The state of the decentralized finance industry today can be compared to the dawn of the aviation industry, and like the earliest pioneers of flight, it's chasing a solution to the wrong problem.

At the end of the 19th century, pioneers of human flight such as Otto Lilienthal, the man who invented the first heavier-than-air glider, and the legendary Wright brothers Orville and Wilbur spent years devising ways for humans to master the skies. They were incredibly successful, with Lilienthal becoming known as the "Flying Man" of Germany after developing the concept of the modern wing and carrying out over 2,000 successful glides before his demise in 1896. Following in his wake, the Wright brothers wrote their names in the history books when they succeeded in launching the first sustained flight with a powered, controlled aircraft in December 1903.

Lilienthal and the Wright brothers successfully took to the skies, and in the process, changed the world as we know it. But they cannot be credited with creating the modern air transportation system that ferries people across the globe today. These trailblazers were focused on taking off and staying in the skies, but it was only with the invention of the modern jet engine several decades later that we were able to answer the question of how we can safely and reliably fly hundreds of people across the oceans.

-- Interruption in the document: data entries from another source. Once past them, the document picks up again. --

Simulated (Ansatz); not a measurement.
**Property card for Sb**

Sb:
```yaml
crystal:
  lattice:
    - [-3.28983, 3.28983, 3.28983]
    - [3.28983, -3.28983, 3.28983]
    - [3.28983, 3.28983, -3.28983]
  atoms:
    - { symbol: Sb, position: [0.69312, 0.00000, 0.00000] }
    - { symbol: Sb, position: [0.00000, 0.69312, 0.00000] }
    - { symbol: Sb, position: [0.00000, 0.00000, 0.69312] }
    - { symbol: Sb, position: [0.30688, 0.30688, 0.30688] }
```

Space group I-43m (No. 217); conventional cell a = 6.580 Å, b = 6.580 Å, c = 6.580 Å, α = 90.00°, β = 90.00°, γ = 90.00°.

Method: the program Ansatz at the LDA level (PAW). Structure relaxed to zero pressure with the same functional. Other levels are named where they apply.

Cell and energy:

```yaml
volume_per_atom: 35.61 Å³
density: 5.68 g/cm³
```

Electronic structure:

It's a similar situation in DeFi today, where the vast majority of blockchain developers are trapped in an old way of thinking. Yes, decentralized finance is possible, but the way it works now will not enable DeFi to replace traditional finance.

Today, almost every blockchain relies on "messages" between smart contracts that update their balances. The core innovation of decentralized ledgers is to enable the free flow of assets, yet the current approach does not allow for these assets to flow efficiently or safely because most existing platforms don't inherently understand what an asset is. This means that they struggle to handle digital assets in much the same way as the Wright brothers' Kitty Hawk biplane would not be able to cope if fitted with a modern GE turbine engine.

Current Smart Contracts Can Only Fly So Far

Traditional DeFi is built using a "message-oriented approach" that has no concept of what cryptocurrencies actually are. Because of this, it means that your crypto wallet doesn't actually "hold" your assets. "Wallet" is really the wrong word, for what it actually does is act as a gateway that provides access to digital assets that are located somewhere else entirely. The majority of crypto owners don't even know where they are located.

Digital tokens are, in fact, just a creation of smart contracts. To create a token on Ethereum, developers deploy an ERC-20 contract that creates and maintains an internal list of balances for account addresses, which define who "owns" each token. So, this list might look like:

Alice owns 50 USDC, Bob owns 23.4 USDC and John owns 6 USDC. When Alice decides to "send" 5 USDC to Bob, she doesn't send those assets from her wallet to his. Rather, she sends a message to the smart contract, essentially telling it to delete 5 USDC from her balance and add it to Bob's.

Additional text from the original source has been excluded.